It probably benefits Thunderbolt the most, where you do have GPU's and high speed storage that could use a doubling of bandwidth because fewer pci-e lanes are available to the adapter.
But...
4.0 is going to generate more heat than 3.0
Traces will be shorter which anyone who knows how short TB cables are now will understand is going to have a balancing impact on how useful the added bandwidth is
Given that high impact lanes are coming straight off the CPU, we won't really see 4.0 from Intel until they both have 10nm AND they have the heat from 10nm better controlled, not to mention that 4.0 requires new CPU design (probably the real reason they are behind the 8 ball on this tech)
The real world impact of SSD's going from SATA to NVME was limited already. The impact of 4.0 on SSD's real world results (not benchmarks) isn't going to night and day anyone. Shave a second off a software load or 1.5 sec from a boot?
SSD's moving that fast are going to be hot as can be until we have much more efficient controllers. Again that means you won't see the tech in anything but desktops or servers for years.

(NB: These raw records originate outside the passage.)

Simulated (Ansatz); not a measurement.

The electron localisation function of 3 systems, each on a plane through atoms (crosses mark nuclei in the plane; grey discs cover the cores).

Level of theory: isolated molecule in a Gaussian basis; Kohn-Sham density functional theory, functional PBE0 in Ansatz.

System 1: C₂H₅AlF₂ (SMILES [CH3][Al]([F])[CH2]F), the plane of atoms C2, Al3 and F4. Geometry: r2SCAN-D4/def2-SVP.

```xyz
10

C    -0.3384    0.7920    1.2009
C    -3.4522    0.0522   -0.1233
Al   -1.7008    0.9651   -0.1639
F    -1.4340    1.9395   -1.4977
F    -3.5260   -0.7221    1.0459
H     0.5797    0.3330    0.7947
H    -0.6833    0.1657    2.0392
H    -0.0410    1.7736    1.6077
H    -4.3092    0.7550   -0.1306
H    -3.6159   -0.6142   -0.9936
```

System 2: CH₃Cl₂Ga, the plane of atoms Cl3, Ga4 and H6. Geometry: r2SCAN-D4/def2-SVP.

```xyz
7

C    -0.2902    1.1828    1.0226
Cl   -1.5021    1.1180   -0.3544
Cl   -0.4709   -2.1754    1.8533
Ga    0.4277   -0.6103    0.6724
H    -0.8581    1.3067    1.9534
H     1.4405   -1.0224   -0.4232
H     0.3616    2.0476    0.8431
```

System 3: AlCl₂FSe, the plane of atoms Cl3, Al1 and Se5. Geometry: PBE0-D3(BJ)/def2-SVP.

It's something Intel is definitely lagging on. But they aren't wholly incorrect on the impact to real world computing. Will we eventually need the speed? Yes surely. But the software world will continue to develop products that hit the middle of the market with some products (games usually) targeting the more advanced hardware once in a while. So even if you have the potential, for this market you won't really see results from actual products that have a real effect on your daily use for 5 years or so. That means Intel should be ready now, but if they are ready in a year or two they'll be late but not out of the game.